I have a couple of cheese biscuit recipes that we both love which have a touch of cayenne pepper for a slight hint of heat. As I adore jalapeno and cheese together I decided to up the heat of my cheese biscuits. This jalapeno cheddar biscuit recipe is just as simple as throwing all the ingredients into a blender to blitz.
The colour of the dough goes a slight green and I only used two jalapeno peppers of medium size. When the biscuits are baked the green colour disappears and it replaced with a golden shade. Otherwise they would be perfect for Saint Patrick’s Day! You could add another jalapeno if you like a hotter heat.
I used as strong a Cheddar cheese as I possibly could find. Although Aruba is awash with many, many flavours of Gouda I am limited to the varieties of Cheddar cheese. There is some amazing Gouda though. Perhaps my next batch of jalapeno cheese biscuits should incorporate Gouda. A strong Cheddar bakes well with the coconut flour and gives these jalapeno cheddar biscuits a great melt in your mouth texture.
Jalapeno Cheddar Biscuits
We feasted on these jalapeno cheddar biscuits with relish but saved some for the next day. I stored them in the fridge so they hardened up a bit in texture but still tasted delicious. Actually, I would go as far to say that they are moreish as I could not pass the fridge without opening the door and popping one in my mouth under the guise of taste testing.
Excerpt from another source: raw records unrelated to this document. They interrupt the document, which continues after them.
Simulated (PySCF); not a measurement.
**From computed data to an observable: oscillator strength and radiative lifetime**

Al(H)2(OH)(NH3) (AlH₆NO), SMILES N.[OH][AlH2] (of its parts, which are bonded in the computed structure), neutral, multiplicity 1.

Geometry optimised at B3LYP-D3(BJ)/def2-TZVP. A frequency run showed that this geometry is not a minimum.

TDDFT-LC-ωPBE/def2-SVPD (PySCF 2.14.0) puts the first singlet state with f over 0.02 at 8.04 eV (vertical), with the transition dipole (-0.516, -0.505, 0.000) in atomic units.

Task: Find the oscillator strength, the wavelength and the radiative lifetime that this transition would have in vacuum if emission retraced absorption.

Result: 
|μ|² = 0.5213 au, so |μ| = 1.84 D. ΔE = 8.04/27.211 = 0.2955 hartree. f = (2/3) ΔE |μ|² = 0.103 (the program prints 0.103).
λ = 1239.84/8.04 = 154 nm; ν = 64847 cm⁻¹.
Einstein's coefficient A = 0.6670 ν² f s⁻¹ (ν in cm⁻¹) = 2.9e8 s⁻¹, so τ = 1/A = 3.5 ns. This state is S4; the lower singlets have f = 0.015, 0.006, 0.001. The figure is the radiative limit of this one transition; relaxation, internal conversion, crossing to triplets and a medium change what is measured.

As with my cream cheese cookies, the dough for these jalapeno cheddar biscuits needs to be rolled out in parchment paper then firmed up in the fridge or the freezer before baking. The mixture is too sticky to handle otherwise. You could make the dough beforehand and store in the fridge, ready to whip up a batch of these delicious melt in your mouth, go well with a glass of wine delights!